Churn rate, as applied to a customer base, refers to the proportion of contractual customers or subscribers who leave a supplier during a given time period. It is a possible indicator of customer dissatisfaction, cheaper and/or better offers from the competition, more successful sales and/or marketing by the competition, or reasons having to do with the customer life cycle. The churn rate can be minimized by creating barriers which discourage customers to change suppliers (contractual binding periods, use of proprietary technology, unique business models, etc.), or through retention activities such as loyalty programs. It is possible to overstate the churn rate, as when a consumer drops the service but then restarts it within the same year. Suppliers may find that if they offer a loss-leader "introductory special", it can lead to a higher churn rate and subscriber abuse, as some subscribers will sign on, let the service lapse, then sign on again to take continuous advantage of current specials.
Churn rate is an important factor for any business with a subscriber-based service model, including mobile telephone networks and pay TV operators. The term is also used to refer to participant turnover in peer-to-peer networks.

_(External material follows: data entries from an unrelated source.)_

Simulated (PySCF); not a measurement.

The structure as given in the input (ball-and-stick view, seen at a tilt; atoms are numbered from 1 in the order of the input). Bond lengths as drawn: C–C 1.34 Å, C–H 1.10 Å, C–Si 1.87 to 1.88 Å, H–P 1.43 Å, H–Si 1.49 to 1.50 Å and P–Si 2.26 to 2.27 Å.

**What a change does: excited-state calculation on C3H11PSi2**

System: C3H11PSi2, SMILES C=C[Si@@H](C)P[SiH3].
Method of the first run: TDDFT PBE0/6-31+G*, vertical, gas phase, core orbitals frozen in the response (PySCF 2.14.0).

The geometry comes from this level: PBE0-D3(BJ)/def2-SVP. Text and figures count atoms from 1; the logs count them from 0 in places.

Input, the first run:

Within a peer-to-peer network, the churn rate refers to the number of peers leaving the system during a given period—usually an hour, rather than a year. It is a significant problem for large-scale systems, as they must maintain consistent information about peers in the system in order to operate most effectively. For example, with a large churn rate it may be impossible to index file locations, making some files inaccessible even though peers have them available.
In some business contexts, churn rate also refers to high employee turnover within a company. For instance, most fast food restaurants have a routinely high churn rate among employees.
Churn rate is also sometimes called attrition rate. It is one of two primary factors that determine the steady-state level of customers a business will support.